One of the important aspects of protecting software from attack, theft of algorithms, or illegal software use is eliminating the possibility of performing reverse engineering. One common method used to deal with these issues is code obfuscation. However, it is proven to be ineffective. Code encryption is a much more effective means of defying reverse engineering, but it requires managing a cryptographic key available to none but the permissible users. The thesis presents a system for managing cryptographic keys in a protected environment and supporting execution of encrypted code. The system has strong security guarantees. In particular, the cryptographic keys are never stored on the target machine, but rather delivered to it from a remote server, upon a successful verification of its authenticity. The keys and the decrypted instructions are protected by a thin hypervisor at all times. The system allows the encryption and execution of both native and Java code.

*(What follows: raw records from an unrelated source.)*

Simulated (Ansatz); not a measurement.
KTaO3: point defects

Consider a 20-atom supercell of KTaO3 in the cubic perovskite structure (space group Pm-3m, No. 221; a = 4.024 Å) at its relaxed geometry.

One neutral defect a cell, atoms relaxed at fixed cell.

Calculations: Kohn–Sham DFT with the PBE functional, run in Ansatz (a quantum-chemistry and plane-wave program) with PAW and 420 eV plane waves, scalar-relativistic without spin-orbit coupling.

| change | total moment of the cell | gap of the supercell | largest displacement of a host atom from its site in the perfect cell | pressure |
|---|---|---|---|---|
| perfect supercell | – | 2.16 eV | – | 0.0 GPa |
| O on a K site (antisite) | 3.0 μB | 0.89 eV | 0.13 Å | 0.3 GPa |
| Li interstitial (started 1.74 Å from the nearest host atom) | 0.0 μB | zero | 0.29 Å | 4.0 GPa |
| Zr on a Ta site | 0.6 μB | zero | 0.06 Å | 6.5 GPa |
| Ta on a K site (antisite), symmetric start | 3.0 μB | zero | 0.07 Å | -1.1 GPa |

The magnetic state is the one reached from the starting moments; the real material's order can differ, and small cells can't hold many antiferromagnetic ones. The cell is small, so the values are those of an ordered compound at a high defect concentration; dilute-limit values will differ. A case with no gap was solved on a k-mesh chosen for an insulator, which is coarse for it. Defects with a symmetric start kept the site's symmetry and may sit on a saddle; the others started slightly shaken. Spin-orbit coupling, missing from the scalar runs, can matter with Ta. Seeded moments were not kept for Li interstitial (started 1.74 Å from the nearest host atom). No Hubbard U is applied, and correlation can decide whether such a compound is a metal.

During native code execution, the decrypted instructions are inaccessible to a potentially malicious code. This is achieved by either preventing execution of any other code or by protecting the memory region containing the decrypted instructions during their execution.
Java programs, unlike native programs, are not executed directly by the processor, but are interpreted (and sometimes compiled) by the Java Virtual Machine (JVM). Therefore, the JVM will require the cryptographic key to decrypt the encrypted portions of Java code, and there is no feasible way of securing the key inside the JVM. The thesis proposes to implement a Java bytecode interpreter inside the secure environment, governed by a thin hypervisor. This interpreter will run in parallel to the standard JVM, both cooperating to execute encrypted Java programs.